RichEdit Plain-Text Controls

A Unicode plain-text editor appears to have a single set of character formatting properties for the entire text and a single set of paragraph formatting properties. With NotePad, for example, you can choose a normal, bold, italic, or bold-italic font of any reasonable size and your choice is used consistently throughout the text (at least if the text is all of one script). In particular, you cannot have a run of text with a bold font followed by a run with a normal weight font. Such variations are nominally the province of rich text. Paragraph properties are limited to the BiDi attributes of left versus right alignment and left-to-right versus right-to-left directionality and they also are used uniformly throughout the text.

But things aren’t as simple as these seem partly because TrueType glyph indices are 16-bit numbers, limiting a single font to 65535 glyphs, and Unicode has more than 110,000 characters. Therefore multiple fonts are needed to display arbitrary Unicode text. In this sense, any Unicode plain-text editor has to have some degree of “richness”. Furthermore IME’s (input method editors) are used for entering Japanese, Chinese and Korean text and the IME’s need temporary character formatting such as underlining. Accordingly NotePad uses multiple fonts when necessary and has temporary formatting for IME’s as well. Spell and grammar checking requires similar temporary formatting, such as squiggly underlines.
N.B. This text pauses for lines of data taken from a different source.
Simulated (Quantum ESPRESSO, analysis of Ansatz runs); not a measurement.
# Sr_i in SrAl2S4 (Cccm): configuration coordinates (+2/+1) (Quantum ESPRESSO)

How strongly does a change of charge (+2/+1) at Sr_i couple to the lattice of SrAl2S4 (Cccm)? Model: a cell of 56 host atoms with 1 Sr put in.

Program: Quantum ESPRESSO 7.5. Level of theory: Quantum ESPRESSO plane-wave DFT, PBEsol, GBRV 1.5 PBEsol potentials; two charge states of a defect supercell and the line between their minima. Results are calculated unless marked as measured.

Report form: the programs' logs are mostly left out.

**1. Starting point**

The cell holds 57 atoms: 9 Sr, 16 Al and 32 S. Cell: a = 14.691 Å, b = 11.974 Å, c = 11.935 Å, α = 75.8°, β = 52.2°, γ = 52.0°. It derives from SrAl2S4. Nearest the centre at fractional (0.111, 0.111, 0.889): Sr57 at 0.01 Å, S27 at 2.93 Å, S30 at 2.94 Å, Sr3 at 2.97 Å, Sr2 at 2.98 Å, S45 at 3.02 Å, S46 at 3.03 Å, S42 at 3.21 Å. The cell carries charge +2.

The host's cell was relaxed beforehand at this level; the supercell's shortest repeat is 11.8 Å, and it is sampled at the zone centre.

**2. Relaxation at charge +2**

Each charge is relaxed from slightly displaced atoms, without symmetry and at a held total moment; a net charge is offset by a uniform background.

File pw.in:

This post describes why RichEdit has plain-text controls and a bit how they work. Implemented with an engine capable of very rich text, they have somewhat more character formatting richness than you might expect. The richness is handy for temporary formatting beyond what’s needed by IME’s.

To understand why RichEdit offers plain-text controls, let’s look back into end of the last century. Microsoft Word 97 (along with Excel 97) introduced Unicode to the real world in 1997. Up to then, no major computer application was based on Unicode. Office 97 was developed on the Windows NT 4.0 operating system, which was based on Unicode, and on pre-release versions of Windows 95, which had some Unicode support. At the time, NT 4.0 was used primarily for program development. The Windows OS that ran Office 97 on personal computers was almost exclusively Windows 95, which didn’t have a Unicode plain-text edit control. Office 97 needed a Unicode plain-text edit controls for various kinds of built-in and programmable dialog boxes and also for all the Outlook text boxes. Since the Office division owned RichEdit 2.0, which was based on Unicode, the decision was made to extend RichEdit to deliver plain-text as well as rich-text controls. For these plain-text controls unless an East-Asian IME (input method editor) composition was active, the default CHARFORMAT2 was used for the entire control; character format runs weren’t even instantiated. As such the controls were limited to displaying text with a single font. Also the undeletable final carriage return that appears in a rich-text control doesn’t occur in a plain-text control and there is only a single set of paragraph formatting properties.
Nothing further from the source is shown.